2. Is there any reason why either method *can't* be used?
3. What other methods are there? Or, how would you improve on these methods?
I'd appreciate your input on this subject, or if you can recommend other Apache directives/PHP functions that would be useful in this scenario.
The other method has a tiny bit more overhead, of course, but only a tiny bit, and it should allow you to send the proper status code.
BTW, I've done similar simply by sending the right headers and using include() for the image file. In my case it wasn't that the image file might or might not be found, but someone wanted a specific item in the DB updated whenever specific images were called. So I just did the DB updates based on the request, then sent the headers and included the image file and it worked fine.... I think. I should dig that up and make sure ;-)
Seems that keeping all the caching/serving logic in the PHP scripts adds to portability and ease of updating. Does anyone feel as though there is any significant difference between using the file_exists PHP function or mod_rewrite's -f flag? I'd use mod_rewrite if it was noticeably better -- but it seems that readfile is a low overhead function and I imagine that file_exists is too.
;)
That said, I think if you do benchmark, drcrombie's last post is almost certain to be right.
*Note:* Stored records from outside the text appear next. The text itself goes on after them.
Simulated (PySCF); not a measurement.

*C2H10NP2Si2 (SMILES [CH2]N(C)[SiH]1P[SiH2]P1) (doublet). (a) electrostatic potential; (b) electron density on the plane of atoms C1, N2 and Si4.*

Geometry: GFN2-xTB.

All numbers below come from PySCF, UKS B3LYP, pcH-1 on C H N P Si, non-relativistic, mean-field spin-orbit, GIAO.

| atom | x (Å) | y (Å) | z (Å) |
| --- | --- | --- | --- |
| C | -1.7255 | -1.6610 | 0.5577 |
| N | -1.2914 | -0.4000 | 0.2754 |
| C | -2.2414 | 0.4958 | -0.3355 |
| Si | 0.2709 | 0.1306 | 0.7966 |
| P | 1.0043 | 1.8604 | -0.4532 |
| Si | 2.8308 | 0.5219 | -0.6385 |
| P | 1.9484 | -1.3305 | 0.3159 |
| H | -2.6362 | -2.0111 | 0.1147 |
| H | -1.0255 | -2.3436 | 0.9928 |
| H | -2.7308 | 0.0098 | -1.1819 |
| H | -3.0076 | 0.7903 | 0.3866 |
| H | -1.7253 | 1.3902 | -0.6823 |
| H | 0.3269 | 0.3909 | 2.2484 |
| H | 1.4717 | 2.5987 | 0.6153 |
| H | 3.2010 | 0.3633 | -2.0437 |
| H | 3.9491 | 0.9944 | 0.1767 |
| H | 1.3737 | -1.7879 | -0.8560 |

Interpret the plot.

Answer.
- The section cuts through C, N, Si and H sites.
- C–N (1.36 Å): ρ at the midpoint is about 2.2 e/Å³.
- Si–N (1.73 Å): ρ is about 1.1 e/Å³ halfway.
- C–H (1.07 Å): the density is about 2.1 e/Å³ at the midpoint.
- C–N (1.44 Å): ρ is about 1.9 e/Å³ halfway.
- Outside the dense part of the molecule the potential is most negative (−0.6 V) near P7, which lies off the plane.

I'm not actually sure that having it in .htaccess or httpd.conf would make that much difference *if* you're already allowing .htaccess with Allow Override. I *think* that the main drag on the server from .htaccess is enabling it at all so that the server is forced to recurse up through the directory hierarchy and check every directory for any parent .htaccess that is in force. Once you've set it to Allow Override, is httpd.conf significantly faster?
Anyway, like he said, not much of a muchness (whatever that means!).